I regret that I am approaching this first day of school with a sense of dread instead of a sense of celebration. Based on all the things that happened last year, I am just scared. Last week, I wrote about the ways that I am working to bring the lessons of Go Girls! Camp - an experience my daughter absolutely loved - into this school year as I support my daughter at home.
But this week, I am worried again. When my daughter leaves school for day and returns to the comfort of our safe and cozy, Go Girls!-inspired home, that is one thing. But, what happens when she’s in school? What happens when she wakes up tired and grumpy and just plain sad and decides that she is going cry through the first hour of class? What happens when she is on the playground and she encounters the girls who have decided that they don’t like her and she follows them around even more? What happens when the next level of math feels too hard for her and, instead of asking for help or breaking down into bite-sized steps, she takes out her frustration on the kid next to her? My daughter’s limited social-emotional capacity diminishes her joy at school. The bad news is that this experience is not unique to my daughter. There are thousands of kids who are still learning the skills of...
- Social awareness;
- Relationship skills; and
- Responsible decision making
...who are struggling in school as a result. These students, who may not have received the foundational learning in their early childhoods to set them up for success in these areas, are struggling with low grades, confidence in their abilities, behavior issues, and lacking that feeling of belonging that makes it possible for any of us to get up early and go to the same place day in and day out.
The good news is that there are a ton of smart people out there working very hard to help all students discover a sense of joy in their school lives and I am proud to call them my colleagues.
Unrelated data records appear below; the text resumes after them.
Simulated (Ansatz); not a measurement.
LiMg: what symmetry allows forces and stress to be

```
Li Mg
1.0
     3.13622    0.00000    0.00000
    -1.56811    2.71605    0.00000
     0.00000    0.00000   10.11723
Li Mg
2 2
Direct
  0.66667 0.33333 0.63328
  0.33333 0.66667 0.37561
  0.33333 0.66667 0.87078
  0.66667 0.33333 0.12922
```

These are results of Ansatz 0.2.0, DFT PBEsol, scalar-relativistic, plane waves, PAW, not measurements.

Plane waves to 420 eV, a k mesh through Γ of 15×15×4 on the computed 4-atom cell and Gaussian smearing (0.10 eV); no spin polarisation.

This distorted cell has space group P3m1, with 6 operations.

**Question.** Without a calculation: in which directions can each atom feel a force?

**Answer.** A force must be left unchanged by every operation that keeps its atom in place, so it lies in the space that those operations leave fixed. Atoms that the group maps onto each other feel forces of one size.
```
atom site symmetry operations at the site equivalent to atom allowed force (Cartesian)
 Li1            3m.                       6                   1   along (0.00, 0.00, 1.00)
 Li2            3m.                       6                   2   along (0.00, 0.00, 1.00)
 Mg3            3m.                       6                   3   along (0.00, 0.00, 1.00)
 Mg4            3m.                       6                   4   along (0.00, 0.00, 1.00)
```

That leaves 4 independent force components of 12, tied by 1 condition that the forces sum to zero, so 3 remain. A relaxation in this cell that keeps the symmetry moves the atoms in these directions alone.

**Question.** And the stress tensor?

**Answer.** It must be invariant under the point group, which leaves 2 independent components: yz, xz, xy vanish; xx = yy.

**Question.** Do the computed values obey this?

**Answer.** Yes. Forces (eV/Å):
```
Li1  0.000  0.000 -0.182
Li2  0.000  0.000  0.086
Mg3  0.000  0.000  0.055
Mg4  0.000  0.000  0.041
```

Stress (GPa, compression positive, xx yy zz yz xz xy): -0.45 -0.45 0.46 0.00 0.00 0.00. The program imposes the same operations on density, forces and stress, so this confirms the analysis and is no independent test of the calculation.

My 25 year career has been dedicated to working with youth in after-school and summer programs. For most of these years, this field, now known as “Expanded Learning”, has led the conversation in what quality social-emotional learning experiences look, sound, and feel like for children and youth of all ages. Researchers from this field have shown that young people thrive and ultimately succeed when they can consistently engage in learning opportunities that are;
- Active - hands-on, project-based, engaging all the senses
- Collaborative - working on tasks with a team to accomplish a common goal
- Meaningful - relevant to their interests and experiences and enroll them as leaders and active participants
- Support Mastery - allows them to take ownership of their own sense of growth and progress in complex skill building
- Expand Horizons - exposes them to people, situations, issues, and ideas outside of their everyday experience
What the Expanded Learning field has done so well is to put this research into the hands of out-of-school time practitioners in ways that have actually helped to strengthen program quality and open up the conversation between after-school staff and school day faculty. According to a recent paper, Finding Common Ground: Connecting Social-Emotional Learning During and Beyond the School Day,:
“The Common Core State Standards represent ambitious and holistic goals for student learning, which California schools have committed to pursue. Embedded in the standards are strong expectations regarding “non-academic” skills that are important to student success. Simultaneously, school leaders in California face increased accountability for student engagement and school climate, along with critiques of previous student behavior and discipline policies.
Taken together, these changes are creating a new emphasis on social-emotional skills as a cornerstone of student success; an emphasis that is affecting what happens in classrooms during the regular school day, and in programs serving young people during out-of-school hours.”
Reading this makes me smile. It makes me smile because I can believe that, when I send my daughter off to school, I am not the only one looking out for her. It makes me smile because I know that I am not the only one who is sensitive to her social-emotional needs and recognizes how important it is to help her development in this realm.
I entered the field of Expanded Learning over two decades ago, way before I knew I would one day “grow up” to get married and build a family through adoption. Today, on this first day of school, I can smile knowing that I have dedicated my work to a field that is going to change the trajectory of my daughter’s educational experience. Even though I am still worried, that is something that I can celebrate.
Another thing I can celebrate is that, this fall, we are bringing the Go Girls! movement back to afterschool.